Developing a Robust Serial Communication Framework Between Microcontrollers
Serial communication between microcontrollers is essential for most embedded systems designs. Poorly designed communication frameworks can lead to unreliable system behaviours and can limit future scalability.
This session will explain the basics of building a robust serial communication framework between two microcontrollers. I will cover the key design considerations such as,
- Understanding the system requirements: Identifying the data to be transmitted, upload frequency, and understanding the limitations of the communication link.
- Packet structure and message types design: Creating packet structures and message types taking the requirements into account.
- Error detection: Implementing techniques such as CRCs to ensure data integrity.
- Retries and timeouts: Strategies for handling missing packets and maintaining a reliable communication based on the system requirements.
Attendees will understand the basics of building scalable and reliable serial communication protocols that minimize future pitfalls.
What this presentation is about and why it matters
How do you turn “just send bytes” into a serial link that stays predictable when packets are lost, buffers overflow, or two microcontrollers start talking at once? Prabo Semasinghe approaches that question as a practical firmware case study, grounded in microcontroller-to-microcontroller communication over UART and related serial links. He walks through the design decisions behind a robust protocol, from requirements and packet structure to system behavior, state machines, and testing. If you have ever had a protocol work in the lab and then fail in the field, this session is aimed at the design pressures that make that happen.

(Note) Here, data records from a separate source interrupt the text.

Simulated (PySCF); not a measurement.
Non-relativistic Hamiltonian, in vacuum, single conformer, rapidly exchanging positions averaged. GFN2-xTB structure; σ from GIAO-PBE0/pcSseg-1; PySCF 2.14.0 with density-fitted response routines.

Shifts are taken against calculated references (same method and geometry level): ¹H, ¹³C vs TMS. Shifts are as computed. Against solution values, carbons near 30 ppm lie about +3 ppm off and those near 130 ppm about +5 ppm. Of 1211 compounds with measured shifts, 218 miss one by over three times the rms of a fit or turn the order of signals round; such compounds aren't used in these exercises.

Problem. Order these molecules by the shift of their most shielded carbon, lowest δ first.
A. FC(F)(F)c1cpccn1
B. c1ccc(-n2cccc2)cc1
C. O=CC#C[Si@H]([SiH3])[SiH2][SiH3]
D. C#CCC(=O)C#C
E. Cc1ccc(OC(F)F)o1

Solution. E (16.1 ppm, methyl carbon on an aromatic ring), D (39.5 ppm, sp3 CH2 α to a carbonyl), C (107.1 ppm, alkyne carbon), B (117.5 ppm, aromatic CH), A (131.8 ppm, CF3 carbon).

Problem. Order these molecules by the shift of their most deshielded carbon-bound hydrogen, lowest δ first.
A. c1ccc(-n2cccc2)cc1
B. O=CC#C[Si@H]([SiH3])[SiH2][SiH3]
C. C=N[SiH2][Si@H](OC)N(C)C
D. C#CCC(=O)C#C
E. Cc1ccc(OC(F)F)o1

Who will benefit the most from this presentation
- Firmware engineers working on MCU-to-MCU links who need a protocol they can own end to end
- Embedded developers dealing with tight memory, bandwidth, or power limits on serial communication
- Systems engineers who have seen packet loss, desynchronization, or retry loops create instability
- Engineers planning firmware upgrade or file-transfer flows over a custom link
- Technical leads who want a clearer process for designing and testing communication behavior
What you need to know
A basic grasp of embedded firmware and serial communication will help.
- Familiarity with microcontrollers and UART-style links
- Comfort reading about packet fields and protocol behavior
- Some exposure to testing firmware, including failure cases
Glossary (terms used in this talk)
- CRC (Cyclic Redundancy Check): An error-detection method that computes a check value from a block of data to detect accidental corruption.
- Byte stuffing: A framing technique that transforms reserved byte values before transmission so they are not mistaken for delimiters or control bytes. The receiver reverses the transformation to recover the original payload.
- Checksum: A compact value computed from data to help detect corruption during transmission or storage. It is usually cheaper to compute than stronger integrity checks, but it may detect fewer error patterns.
- Heartbeat / keep-alive: A periodic signal or message used to show that a communication link is still active even when no application data is being sent. It helps systems distinguish an idle link from a broken one.
- State machine: A model that defines how a system moves between named states in response to inputs, events, or timeouts. It is often used to make protocol behavior explicit and predictable.
- UART: A serial communication peripheral widely used for debug output and host-device messaging. It can carry logs or test results during embedded startup and shutdown flows.
- CAN: A robust multi-node communication bus with built-in arbitration and error handling features. It is widely used in embedded and automotive systems where shared-bus communication is a fit.
- Modbus: A widely used industrial communication protocol family for exchanging structured data between devices. It is commonly used in control and automation environments with established device ecosystems.
Final thoughts
Practical and design-focused, this microtalk gives you a vocabulary for thinking about protocol robustness instead of treating serial links as a byte-shuffling detail. The value is a clearer way to reason about packet structure, system behavior, and failure handling as one connected problem. It will help firmware developers, embedded architects, and anyone who has to make custom links dependable under real constraints. The talk’s spirit is simple: good communication is designed, not hoped for.
This overview is AI-generated from the session transcript. Spot an issue? Let us know.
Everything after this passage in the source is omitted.